The Introductory Post

So guys I’m proud to announce I’ve finally done it! I’ve created a website complete with a blog that I’m finally going to keep up with.

Unlike the other…I can’t even remember how many blogs I’ve tried in the past.

But this one is different. For one, it’s something I’m super passionate about. That’s right–fairy tales. And not just Disney fairy tales (but I definitely do like a good Disney movie), but old fairy tales, new fairy tales, popular retellings, not-so-popular retellings, my own retellings, interesting articles, recent scholarship–you get the idea.

It all started, once upon a time, when I was a little girl…

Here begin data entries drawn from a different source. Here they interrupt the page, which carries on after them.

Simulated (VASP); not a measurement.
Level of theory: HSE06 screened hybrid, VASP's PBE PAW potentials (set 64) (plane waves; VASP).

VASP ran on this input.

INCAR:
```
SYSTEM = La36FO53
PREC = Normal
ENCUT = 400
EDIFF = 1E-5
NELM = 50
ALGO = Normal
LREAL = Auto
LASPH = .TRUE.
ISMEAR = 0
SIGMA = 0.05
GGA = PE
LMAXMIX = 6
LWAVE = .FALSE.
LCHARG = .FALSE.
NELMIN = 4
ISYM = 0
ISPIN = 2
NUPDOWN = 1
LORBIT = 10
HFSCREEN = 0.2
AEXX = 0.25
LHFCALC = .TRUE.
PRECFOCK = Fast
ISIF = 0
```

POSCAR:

I wish I had been this creative as a child.

Okay, so maybe I never had tea with imaginary friends. But for as long as I remember, I would make up stories for my dolls or stuffed animals to act out. Some were inspired by Disney, yes, but many were also inspired by other stories I saw in movies, heard read aloud, or later read myself.

I know, typical writer backstory, right? But much like other writers who are passionate about the craft because of a childhood love of books that never really ended, I too was passionate about books from a young age.

As soon as I learned to read, I developed a thirst for stories and storytelling that, to this day, I’ve been unable to quench. And a lot of what I was reading, before I got my hands on the ever-legendary Harry Potter series early in my elementary school years, was fairy tales and fables found in three obscure fairy tale books and pretty much any of the Little Golden Books.

Does anyone else remember these? Just me?

Those were all pretty much Aesop’s fables and Disney stories when I was a kid, so really, can you blame me?

There’s something about fairy tales that just keeps pulling me back. And not just me, either. Disney is heavily invested in retelling these stories we all know so well, and so is Hollywood. How many Cinderella stories came out in the 90’s and early 2000s? How many viewers did Once Upon a Time get on ABC? How many ways can we tell a fairy tale from the villain’s point of view, or genderbend it, or put in a surprising twist?

There are lots of opinions and research as to why fairy tales don’t ever seem to die, and I’ll admit, I’m curious to know the “why” myself. I get the feeling it’s something we’ll never really know or understand. But I do know one thing: fairy tales are in no danger of dying off yet. They’re just going to keep being retold again and again, sometimes in obvious ways, and sometimes in not so obvious ways.

I think it’ll be fun seeing how the future shapes fairy tales, similar to how the past has shaped them to what we know today. That’s what this blog is all about. Fairy tales, past, present, and future.

I hope you’ll join me on this whirlwind journey looking at the stories we all think we know like the back of our hand, and stories we’ve never heard before.